The Nazca Lines are a series of ancient geoglyphs located in the Nazca Desert in southern Peru. They were designated a UNESCO World Heritage Site in 1994.

The high, arid plateau stretches more than 80km (50miles) between the towns of Nazca and Palpa on the Pampas de Jumana about 400 km south of Lima. Although some local geoglyphs resemble Paracas motifs, scholars believe the Nasca Lines were created by the Nasca culture between 400 and 650 AC. The hundreds of individual figures range in complexity from simple lines to stylized hummingbirds, spiders, monkeys, fish, sharks or orcas, llamas, and lizards.

The lines are shallow designs made in the ground by removing the ubiquitous reddish pebbles and uncovering the whitish ground beneath. Hundreds are simple lines or geometric shapes. More than seventy are designs of animal, bird, fish or human figures.

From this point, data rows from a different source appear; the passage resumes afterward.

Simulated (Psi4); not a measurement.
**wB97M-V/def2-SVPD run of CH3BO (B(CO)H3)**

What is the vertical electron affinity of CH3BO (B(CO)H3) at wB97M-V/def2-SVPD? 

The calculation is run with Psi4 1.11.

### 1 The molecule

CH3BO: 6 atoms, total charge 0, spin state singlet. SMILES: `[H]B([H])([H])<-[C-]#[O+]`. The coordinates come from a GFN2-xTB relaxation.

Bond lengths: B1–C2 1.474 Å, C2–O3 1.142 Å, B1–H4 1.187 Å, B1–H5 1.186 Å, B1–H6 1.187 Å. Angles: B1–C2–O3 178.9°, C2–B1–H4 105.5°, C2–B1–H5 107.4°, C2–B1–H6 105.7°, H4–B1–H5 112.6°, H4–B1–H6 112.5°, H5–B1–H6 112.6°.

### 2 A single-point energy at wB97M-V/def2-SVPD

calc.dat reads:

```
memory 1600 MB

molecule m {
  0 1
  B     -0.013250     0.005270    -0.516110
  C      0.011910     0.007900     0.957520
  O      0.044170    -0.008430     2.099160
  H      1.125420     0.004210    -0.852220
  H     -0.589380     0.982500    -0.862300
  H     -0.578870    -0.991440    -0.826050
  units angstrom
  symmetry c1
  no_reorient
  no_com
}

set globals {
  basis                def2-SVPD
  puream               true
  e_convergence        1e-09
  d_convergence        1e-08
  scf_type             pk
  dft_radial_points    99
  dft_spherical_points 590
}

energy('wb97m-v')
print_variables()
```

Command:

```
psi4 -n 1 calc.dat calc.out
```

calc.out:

The largest figures are over 200m (660ft) across. Scholars differ in interpreting the purpose of the designs, but they generally ascribe religious significance to them. The geometric ones possibly indicate the flow of water or connect to rituals to summon water. The spiders, birds, and plants could be fertility symbols. Other possible explanations include: irrigation schemes or giant astronomical calendars. Due to the dry, windless and stable climate of the plateau and its isolation, for the most part the lines have been preserved. Extremely rare changes in weather may temporarily alter the general designs.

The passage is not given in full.